MichaelLynton_CEOSony
Michael Lynton, CEO Sony Entertainment and CEO and chairman Sony Pictures Entertainment, speaks during an investors' conference at the company's headquarters in Tokyo Nov. 18, 2014. Reuters/Toru Hanai

Sony Pictures Entertainment, which is picking up the pieces after a massive cyberattack last month, has discovered that several internal documents, containing confidential employee data like salary details of senior studio executives, were leaked online.

The documents, which were published late on Monday on the anonymous Internet posting site Pastebin, contained details about the pre-bonus annual salaries of more than 6,000 Sony Pictures employees, including those of at least 17 senior executives, who earn more than $1 million a year, The New York Times reported on Tuesday. The latest breach follows a Nov. 24 attack on the company's systems by a group named #GOP, which stands for Guardians of Peace, according to the Times report.

The salary list was disclosed in a spreadsheet, which apparently contained detailed data about the employees' compensation plans, as well as the employees’ names, job titles, home addresses, bonus plans and current salaries, according to Fusion, which first reported the leak. The report by Fusion also highlighted an internal detail -- based on the leaked information -- that “the upper pay echelon of Sony Pictures is 94 percent male, and 88 percent white.”

Monday’s leak on Pastebin -- titled “Gift of G.O.P.” -- also included links to various archives that apparently contained Sony employees’ passwords, Social Security numbers, salaries and performance reviews, the Times reported.
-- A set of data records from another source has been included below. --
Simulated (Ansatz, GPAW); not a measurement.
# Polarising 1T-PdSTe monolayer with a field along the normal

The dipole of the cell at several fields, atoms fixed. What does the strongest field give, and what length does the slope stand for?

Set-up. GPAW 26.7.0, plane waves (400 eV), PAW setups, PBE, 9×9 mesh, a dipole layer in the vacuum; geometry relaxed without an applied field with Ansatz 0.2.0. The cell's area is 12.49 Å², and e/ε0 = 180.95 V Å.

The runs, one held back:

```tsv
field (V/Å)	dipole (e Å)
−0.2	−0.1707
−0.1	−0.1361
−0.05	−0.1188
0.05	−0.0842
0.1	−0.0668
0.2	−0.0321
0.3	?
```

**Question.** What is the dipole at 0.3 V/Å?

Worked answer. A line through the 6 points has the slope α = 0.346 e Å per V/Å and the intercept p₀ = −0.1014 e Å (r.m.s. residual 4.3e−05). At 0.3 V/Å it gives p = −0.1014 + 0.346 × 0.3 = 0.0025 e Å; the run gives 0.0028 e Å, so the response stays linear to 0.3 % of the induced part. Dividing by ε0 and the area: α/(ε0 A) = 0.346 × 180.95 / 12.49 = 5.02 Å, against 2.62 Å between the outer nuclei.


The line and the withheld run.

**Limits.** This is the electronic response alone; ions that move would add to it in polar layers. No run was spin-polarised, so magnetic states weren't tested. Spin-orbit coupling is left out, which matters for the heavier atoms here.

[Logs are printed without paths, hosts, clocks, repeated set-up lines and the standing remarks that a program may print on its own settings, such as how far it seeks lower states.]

In addition, the hackers also compromised some of the Twitter feeds for Sony films. For instance, the hackers breached an account for “Starship Troopers,” a science fiction series, with the message: “You, the criminals including (CEO) Michael Lynton will surely go to hell. Nobody can help you,” according to the Times report.

On Monday, the FBI issued a private bulletin to companies warning them about a malicious software that can wipe data from computers and make it extremely difficult for companies to recover them. The federal agency did not specify whether the same malware was used in the Sony hack in November, which was followed by the leak of at least five Sony-produced movies, including “Fury,” a World War II drama starring Brad Pitt, and the unreleased “Annie.”